6th January 1915 - Salisbury Cathedral is flooded

On the 6th January 1915, Salisbury Cathedral was flooded.

An Australian newspaper called the Bendigo Advertiser reported that



LOXDON. 6th January.

Considerable damage has been caused in the fen country in Somerset. The Salis- bury Cathedral was flooded. Acccss to the camp on Salisbury Plain is impeded.

Oxford is surrounded by water.

Residents of Maidenhead are living in the upper rooms of their dwellings.[1]

A more local eyewitness account comes from Edith Olivier[2]

It was the month of January 1915, and the unceasing rain of that first autumn of the war had turned the five chalk streams which meet at Salisbury into five raging torrents which no hatches could control. At the same time, an exceptionally high spring-tide rushed up the Avon from the sea. The water could not get away. It broadened out upon the city.
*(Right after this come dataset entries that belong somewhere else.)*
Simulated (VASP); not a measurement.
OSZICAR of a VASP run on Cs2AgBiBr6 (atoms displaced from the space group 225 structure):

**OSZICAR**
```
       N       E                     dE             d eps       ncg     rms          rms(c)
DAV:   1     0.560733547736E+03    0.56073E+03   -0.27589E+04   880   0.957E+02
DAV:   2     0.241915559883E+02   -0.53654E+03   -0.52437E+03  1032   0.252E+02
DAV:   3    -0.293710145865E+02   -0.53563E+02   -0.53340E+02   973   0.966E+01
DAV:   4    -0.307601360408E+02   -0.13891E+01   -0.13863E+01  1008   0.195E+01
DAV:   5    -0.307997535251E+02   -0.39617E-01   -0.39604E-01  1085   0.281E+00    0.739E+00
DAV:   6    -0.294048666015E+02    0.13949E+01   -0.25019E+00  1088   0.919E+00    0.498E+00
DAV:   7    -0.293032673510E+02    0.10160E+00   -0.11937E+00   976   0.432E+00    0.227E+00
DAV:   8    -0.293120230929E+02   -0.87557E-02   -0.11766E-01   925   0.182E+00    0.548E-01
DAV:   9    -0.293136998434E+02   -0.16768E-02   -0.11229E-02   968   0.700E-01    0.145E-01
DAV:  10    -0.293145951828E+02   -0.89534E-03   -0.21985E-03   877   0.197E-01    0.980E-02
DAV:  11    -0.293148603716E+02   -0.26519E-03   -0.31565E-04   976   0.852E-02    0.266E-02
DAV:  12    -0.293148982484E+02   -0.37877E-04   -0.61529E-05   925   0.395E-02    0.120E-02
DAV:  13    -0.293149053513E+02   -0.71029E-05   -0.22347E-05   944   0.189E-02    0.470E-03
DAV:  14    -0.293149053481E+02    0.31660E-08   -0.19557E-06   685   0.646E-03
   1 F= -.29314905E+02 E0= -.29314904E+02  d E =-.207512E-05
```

The interior of the cathedral was even more lovely than the Close outside. All through the night the water had been silently coming up through the floor, and by the morning the Nave was a large still pool, from which the pillars rose and into which they threw their reflections. The medieval glass in the west window made a tangled pattern of light and colour in the water. The nave was quickly emptied of chairs and nothing broke the beauty of its proportions.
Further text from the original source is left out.